Login Form

QuickTalk 20 - Q-TIPS

From Saylor Milton #2484

MICROSPHERE AND FLOX MIXTURE: Microspheres mixed with flox make a tough, non-cracking plastic, which is easily sanded. I mix about 2 parts flocked cotton with one part micro, which makes the material much smoother with more uniform consistency than flox alone. I made a very good looking trim wheel out of this material in the following manner:

Make a mold for the wheel by cutting out a 3" circle in the 3/8" white foam. Mark 12 equally spaced dots around the circumference of the hole. Use the rotary rasp Dremel bit to cut half circles at the dots (this makes the "bumps" on the trim wheel). Grease the edges of this mold and place it on waxed paper on a smooth surface. Pour the flox-microsphere mix into the mold and place waxed paper on top, working out all bubbles. Allow it to cure, cut away the white foam mold and sand it to finished shape.

ED. NOTE: We've used this stuff and have taken to calling it FLOKRO.

From Norman Howell

1. Ref. QUICKTALK #2, pg. 3. Early versions of Safety-T-Poxy specified a mix ratio of 5 to 2, while latex versions said to use a 7 to 3. Hence the apparent discrepancy between my old tip and the current mix ratio. Change the volume ratio in that hint to the current 7 to 3 for current specs. You guys not using Safe-T-Poxy II don't know what you're missing...it really wets the cloth out very rapidly.

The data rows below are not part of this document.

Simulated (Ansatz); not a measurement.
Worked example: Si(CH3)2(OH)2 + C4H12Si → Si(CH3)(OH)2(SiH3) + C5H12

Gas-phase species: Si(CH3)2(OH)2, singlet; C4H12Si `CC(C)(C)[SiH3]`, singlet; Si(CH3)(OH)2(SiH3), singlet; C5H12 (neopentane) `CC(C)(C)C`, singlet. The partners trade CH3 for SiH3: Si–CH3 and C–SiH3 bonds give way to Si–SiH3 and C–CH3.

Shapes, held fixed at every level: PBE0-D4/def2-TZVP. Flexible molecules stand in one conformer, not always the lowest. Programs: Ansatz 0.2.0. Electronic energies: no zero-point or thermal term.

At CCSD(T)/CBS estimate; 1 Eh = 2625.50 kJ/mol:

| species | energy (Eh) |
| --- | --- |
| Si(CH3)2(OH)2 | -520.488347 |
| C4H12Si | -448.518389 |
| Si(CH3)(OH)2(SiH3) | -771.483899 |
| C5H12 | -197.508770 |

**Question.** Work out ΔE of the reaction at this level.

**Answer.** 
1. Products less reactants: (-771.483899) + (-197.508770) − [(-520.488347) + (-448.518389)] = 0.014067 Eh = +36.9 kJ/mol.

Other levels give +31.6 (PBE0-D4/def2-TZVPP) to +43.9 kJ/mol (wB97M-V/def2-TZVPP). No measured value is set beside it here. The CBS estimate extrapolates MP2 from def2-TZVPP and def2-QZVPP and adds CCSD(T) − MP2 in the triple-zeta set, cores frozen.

2. If you haven't yet discovered the fiberglass cutoff wheel for the Dremel, try to get one the next time you're at a hobby shop. The part number is 426 and it fits the mandrel bit for the Dremel. Unlike the carbide cutoff wheels, #409, which shatter when subjected to side loads, the fiberglass wheels are very tough and cut through just about anything including partially wetted out cloth at the edge of a layup (if you forget to knife trim) without grabbing the fibers like the steel blades do.

From Jim Masal #457

I got a nicer finish on the leading edges of the canard and wing by marking a line on a bare foam about 1.5" from the peak of the LE and all along the span on the underside of the surface to be laid up. I then ran duct tape all along this line so that when I did the top layup, I could trim and stipple the glass around the LE and onto the duct tape set back 1.5" on the bottom. After cure, it is easy to trim along the visible tape line. It's also easy to taper-sand the skin, filling the joint with micro prior to glassing the other side. I used the same technique on the other skin layup except that special care should be taken on trimming so as not to trim through the tape and into the first skin underneath.

2. I did not use Peel-Ply on the spar cap, but as the surface got tacky I spread dry micro over all the lap areas (liberally) so that it would all cure and link up together. I got a light part and sanding micro is easier than Peel-Plied epoxy. Don't let anybody kid you that Peel-Ply will eliminate filling and sanding.

Nothing looks classier on a homebuilt than a couple of strobe lights. We've seen a couple that are worth considering. For those of you not handy with a soldering iron, check out the 8 oz. Anti Collision Light ACR ACL-4 sold by Great Plains Aircraft Supply, P.O. Box 1481, Palatine, IL 60078. Phone (312) 359-6558. It sells for $69.95 and is approximately 6.5 in. tall by 1.5 in. diameter. For those of you who enjoy tinkering with electronics and can do some scrounging, we've seen several satisfying examples of a plans-built version by Visual Flight Safety, Apex Airport Hangar 17, 10580 NW Contact Ct., Silverdale, WA 98383. One Q-2 builder put a pair together for about $75.

From Steve Fritsch #2206

1. When laying up a float, non-compound surface, after the application of epoxy is complete, place a piece of 4 to 5 mil (.004 to .005") thick, wrinkle-free plastic polyethylene sheeting over the entire layup. Press the plastic down in center and smooth outward. The plastic must extend at least 1/2" over the outer edge of the foam around the entire perimeter of the part. With a flexible plastic squeegee, start in the center of the dry top of the plastic and squeegee excess epoxy and air toward the outer edges of the part. Keep a uniform wavefront of epoxy flowing. When the wave of epoxy reaches the edge, don't press it off the edge, just push it over so as to form an even fillet with the plastic/glass and edge of foam. This fillet is very important as it prevents air from leaking back in under the plastic - so plan ahead as you squeegee so all edges have enough epoxy to form this fillet.

When finished, return now and then to check that air has not leaked in. This process takes more time but the benefits are:

- on flat parts such as baffles, bulkheads, etc. you can do both sides at once. Complete the first side then very carefully flip it over.

- the surfaces obtained will be smooth, requiring little filler, and easy to sand as the weave will be flattened and filled level.

- the layup will be similar to vacuum bag results and will weigh at least 10% less than a good, lean layup.

- cloth edges such as spar cap edges are held down.

2. If epoxy gets a little stiff, a little heat from a hairdryer will temporarily thin it out.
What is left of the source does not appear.